Half your age... plus seven

How young is too young? Or, more specifically, what qualifies as too much toy and too much boy?

As a result of a tryst with a floppy-haired Frenchie last Friday night, it’s a question I’ve been mulling over considerably this past week. Actually, as I met him at a bus stop at 5am I think technically the tryst took place on Saturday morning. I’m aware of how this sounds but in all fairness at the time my friend Mindy and I had been seeking protection from a toothless tramp, one that had pulled down his pants and tugged at his penis in a most unsavoury manner before following us down the street.

On hearing of our trouble, the bus stop boy and his friend agreed to act as our chaperones. Alas, the toothless one was persistent and, failing to lose him, we decided to hide in the boy’s nearby apartment until the stalker got bored and went away. Of course, once ensconced in the cosy living room Mindy and I were more than happy to share a bottle of Merlot and a game of cards; just because we had to be here, for our safety, there was no reason why we couldn’t enjoy ourselves as well. The friend was a croupier and he wowed us with his nimble fingers and magic tricks. In return we taught them how to play Shit Head. By the time I’d noticed the sunlight streaming through the window, I was curled up on the sofa with bus stop boy, his silky locks against my cheek. When Mindy hinted that we should go, I simply shrugged and told her to watch out for the sex pest on her way home.

Arriving back at mine around lunchtime, Mindy raised her eyebrows, ‘Have fun?’ I rubbed my temples. ‘Where’s the boy?’ Mindy continued, ignoring my scowl, ‘Back with mummy? Or is he doing his homework?’ ‘He wasn’t that young,’ I mumbled, barely mustering the strength to form a defence, ‘he’s doing his finals.’ ‘Yeah, his baccalauréat maybe,’ Mindy scoffed. ‘Did you not see the timetable on his desk? If he’s at university why is he studying Maths, Art, Geography and English?’ I shrugged, ‘Obviously the French education system is a bit different. Come on Mind, he’s so not a schoolboy.’ ‘He’s just passed his driving test!’ Okay, this was true. In fact, he had received the letter only that morning and was as excited as a baby lab. I’d found it endearing at the time. I gasped. Dear God, he was still a teenager. ‘Serves you right for letting your friend walk through the streets of Nice in a black body-con mini dress at 7am,’ Mindy folded her arms and nodded at me sharply. ‘And to think, people were assuming I was a prostitute when you…’

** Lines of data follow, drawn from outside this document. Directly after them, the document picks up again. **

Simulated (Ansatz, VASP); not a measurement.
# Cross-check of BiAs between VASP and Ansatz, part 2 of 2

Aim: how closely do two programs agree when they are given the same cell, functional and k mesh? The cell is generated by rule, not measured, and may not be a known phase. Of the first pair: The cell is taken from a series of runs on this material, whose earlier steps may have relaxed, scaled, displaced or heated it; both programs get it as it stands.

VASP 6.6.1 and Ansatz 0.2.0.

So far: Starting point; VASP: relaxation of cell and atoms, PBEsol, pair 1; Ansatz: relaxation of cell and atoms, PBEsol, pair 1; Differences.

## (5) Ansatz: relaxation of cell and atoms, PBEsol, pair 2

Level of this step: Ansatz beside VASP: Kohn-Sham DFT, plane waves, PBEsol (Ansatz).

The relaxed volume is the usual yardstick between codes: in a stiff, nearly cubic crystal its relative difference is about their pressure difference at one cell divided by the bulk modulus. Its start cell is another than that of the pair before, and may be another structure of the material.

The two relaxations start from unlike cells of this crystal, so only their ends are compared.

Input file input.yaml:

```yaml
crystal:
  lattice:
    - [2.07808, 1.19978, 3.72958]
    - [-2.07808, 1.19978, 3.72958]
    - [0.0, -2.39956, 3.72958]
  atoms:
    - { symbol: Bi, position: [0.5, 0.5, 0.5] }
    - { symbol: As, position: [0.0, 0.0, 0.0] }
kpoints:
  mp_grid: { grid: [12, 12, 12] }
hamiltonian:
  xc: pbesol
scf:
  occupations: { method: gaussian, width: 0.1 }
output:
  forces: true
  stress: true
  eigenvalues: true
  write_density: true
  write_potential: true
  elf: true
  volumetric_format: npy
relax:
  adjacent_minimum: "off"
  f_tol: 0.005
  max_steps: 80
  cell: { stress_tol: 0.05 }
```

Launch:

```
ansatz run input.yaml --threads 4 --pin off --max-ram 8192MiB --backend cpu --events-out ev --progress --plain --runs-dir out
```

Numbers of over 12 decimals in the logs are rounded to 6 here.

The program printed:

Later that day, at Kitty’s pool party, Mindy kindly spread the news that I had a new amour. ‘So hang on a second,’ JC looked up from his plate and held his BBQ chicken in midair, ‘you met two men at a bus stop at 5am and then went back to their apartment? That’s sensible is it girls? And then you…’ JC shook his head at me, ‘and with a child too.’ ‘He was twenty-one,’ I screwed up my eyes and aimed a balled up paper napkin at his forehead, ‘he drank bloody Merlot for Christ sake.’ ‘We’re in France,’ he threw the napkin back, ‘that’s what the kids drink here.’ I sighed, unable to see what the fuss was about; I’ve always liked younger men. In fact, at university I had such a thing for preppy boys in their school uniforms that I had to rule out being a teacher on the basis that an affair with one of my students would be inevitable.

Now that there is a full decade standing in the way of me and a sixth former, the schoolboy thing doesn’t really hold the same allure as it used to but surely any guy over the age of twenty is fair game. As Aaliyah sagely pointed out, age ain’t nothing but a number and this whole bus stop boy incident was making me wonder if it wasn’t time to accept that I was destined to end up with a toy boy. ‘So,’ I enquired ‘how young is too young?’ Snoozie, so called because of her narcoleptic tendencies, had a definitive answer, ‘Half your age plus seven. Any figure below, kiddie fiddling.’ I worked on the maths. ‘Twenty-one is totally fine,’ I said eventually, feeling vindicated. ‘Oh yes, fine. Don’t worry, my boyfriend is younger than me too.’ ‘He’s two years younger Snooz,’ Mindy interrupted, ‘it’s hardly the same as deflowering an adolescent.’ ‘I did no such thing,’ I wailed but I could see arguing was futile; by the end of the party I would be known only as the girl who “deflowers” teenage boys.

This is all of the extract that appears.